A report published by the Local Government and Social Care Ombudsman outlines the details of what it described as a “benefits blunder” by Haringey Council which resulted in the single-parent family living in unsuitable accommodation while the mistake was rectified.
An investigation by the ombudsman found the council at fault for failing to calculate the mother’s benefits properly.
It revealed the council had not used a mandatory "underlying entitlement" rule to work out the woman’s overpayments. Underlying entitlement is a calculation of what a person’s correct benefit entitlement should have been for a period where they have been overpaid.
It also discovered her case had not been correctly referred to the appeals tribunal.
The ombudsman said the council’s actions meant the family were asked to leave their privately rented accommodation after their landlord was wrongly informed the mother owed a significant debt.
Under the rules limiting benefits to a family’s first two children, the woman should always have been eligible for the allowance for her third child because he was born before April 2017, the ombudsman concluded.
The council was also criticised for the way it handled the woman’s homelessness application once she was evicted.
Michael King, the local government and social care ombudsman, said the miscalculation of the woman’s benefit entitlement had resulted in a “significant impact” on her family’s life.
“To compound that problem, the council did not deal with her homelessness application properly and failed to refer her case to the appeal tribunal as it was obliged to do in law,” he said.
He ordered the council to pay the woman £1,000 for the distress caused, a further £1,300 in recognition of the six months spent in unsuitable accommodation and £500 for storage costs incurred when she had to leave her rented property.
The council was also ordered to submit the woman’s case to the appeals tribunal if she was still willing to make an application.
King said the council, which had already contacted the woman over her application, should help find suitable housing for the family.
He said the council had agreed to investigate the calculation errors and audit cases where it calculated overpayments applying the two-child restriction.
It was then required to report its findings to the ombudsman, he said.
“I am pleased the council has accepted my recommendations, and hope the review it has pledged to make of past cases, and the improved policies and procedures it will put in place, will help it to understand what has gone wrong and ensure other people are not placed in the same difficult position as this family,” King added.
A spokesperson for Haringey Council said: “We’re sorry for the mistakes we made in this specific case and have taken steps to fix them.
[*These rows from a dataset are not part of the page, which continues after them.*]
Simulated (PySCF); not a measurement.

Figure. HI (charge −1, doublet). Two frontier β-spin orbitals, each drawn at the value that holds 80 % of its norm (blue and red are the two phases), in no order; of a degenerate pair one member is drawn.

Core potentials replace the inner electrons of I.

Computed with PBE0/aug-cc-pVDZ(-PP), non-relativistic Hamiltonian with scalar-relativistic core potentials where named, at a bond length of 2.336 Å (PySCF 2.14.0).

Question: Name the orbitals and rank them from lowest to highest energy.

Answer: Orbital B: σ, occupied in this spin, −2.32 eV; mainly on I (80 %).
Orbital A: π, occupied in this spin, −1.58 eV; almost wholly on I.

“The wellbeing of residents is a priority for Haringey Council as it is for all local authorities and we’re determined to learn lessons from this to ensure similar situations are not repeated in the future.”
The council has since paid the woman more than £5,500 in compensation and backdated their application to the housing register to January 2018, returning them to the same position on the waiting list if their application had been correctly processed at the time, they added.